TextAttack Augmentation

Open In Colab

View Source on GitHub

Please remember to run the following in your notebook enviroment before running the tutorial codes:

pip3 install textattack[tensorflow]

Augmenting a dataset using TextAttack requries only a few lines of code when it is done right. The Augmenter class is created for this purpose to generate augmentations of a string or a list of strings. Augmentation could be done in either python script or command line.

Creating an Augmenter

The Augmenter class is essensial for performing data augmentation using TextAttack. It takes in four paramerters in the following order:

  1. transformation: all transformations implemented by TextAttack can be used to create an Augmenter. Note here that if we want to apply multiple transformations in the same time, they first need to be incooporated into a CompositeTransformation class.

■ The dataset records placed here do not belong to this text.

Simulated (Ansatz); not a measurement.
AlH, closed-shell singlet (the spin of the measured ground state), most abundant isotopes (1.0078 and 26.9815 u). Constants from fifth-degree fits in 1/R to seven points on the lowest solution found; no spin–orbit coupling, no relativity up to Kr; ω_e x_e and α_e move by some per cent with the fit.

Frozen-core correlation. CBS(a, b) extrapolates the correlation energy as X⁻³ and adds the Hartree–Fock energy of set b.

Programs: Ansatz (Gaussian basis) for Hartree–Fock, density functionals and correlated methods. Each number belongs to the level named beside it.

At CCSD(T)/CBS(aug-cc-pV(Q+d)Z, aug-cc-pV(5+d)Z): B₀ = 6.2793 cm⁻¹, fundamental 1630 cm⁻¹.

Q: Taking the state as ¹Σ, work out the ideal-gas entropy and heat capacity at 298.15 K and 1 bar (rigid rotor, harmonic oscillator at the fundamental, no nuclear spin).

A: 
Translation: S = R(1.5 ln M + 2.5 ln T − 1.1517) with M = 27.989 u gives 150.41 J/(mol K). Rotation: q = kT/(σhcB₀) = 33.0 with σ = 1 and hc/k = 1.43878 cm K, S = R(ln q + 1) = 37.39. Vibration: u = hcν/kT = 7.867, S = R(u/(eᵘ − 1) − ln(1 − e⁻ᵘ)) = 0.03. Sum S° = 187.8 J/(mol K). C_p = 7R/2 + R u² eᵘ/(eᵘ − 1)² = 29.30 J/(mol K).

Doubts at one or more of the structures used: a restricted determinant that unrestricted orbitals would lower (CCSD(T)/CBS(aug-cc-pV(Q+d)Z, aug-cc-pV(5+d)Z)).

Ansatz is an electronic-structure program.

  2. constraints: constraints determine whether or not a given augmentation is valid, consequently enhancing the quality of the augmentations. The default augmenter does not have any constraints but contraints can be supplied as a list to the Augmenter.

  3. pct_words_to_swap: percentage of words to swap per augmented example. The default is set to 0.1 (10%).

  4. transformations_per_example maximum number of augmentations per input. The default is set to 1 (one augmented sentence given one original input)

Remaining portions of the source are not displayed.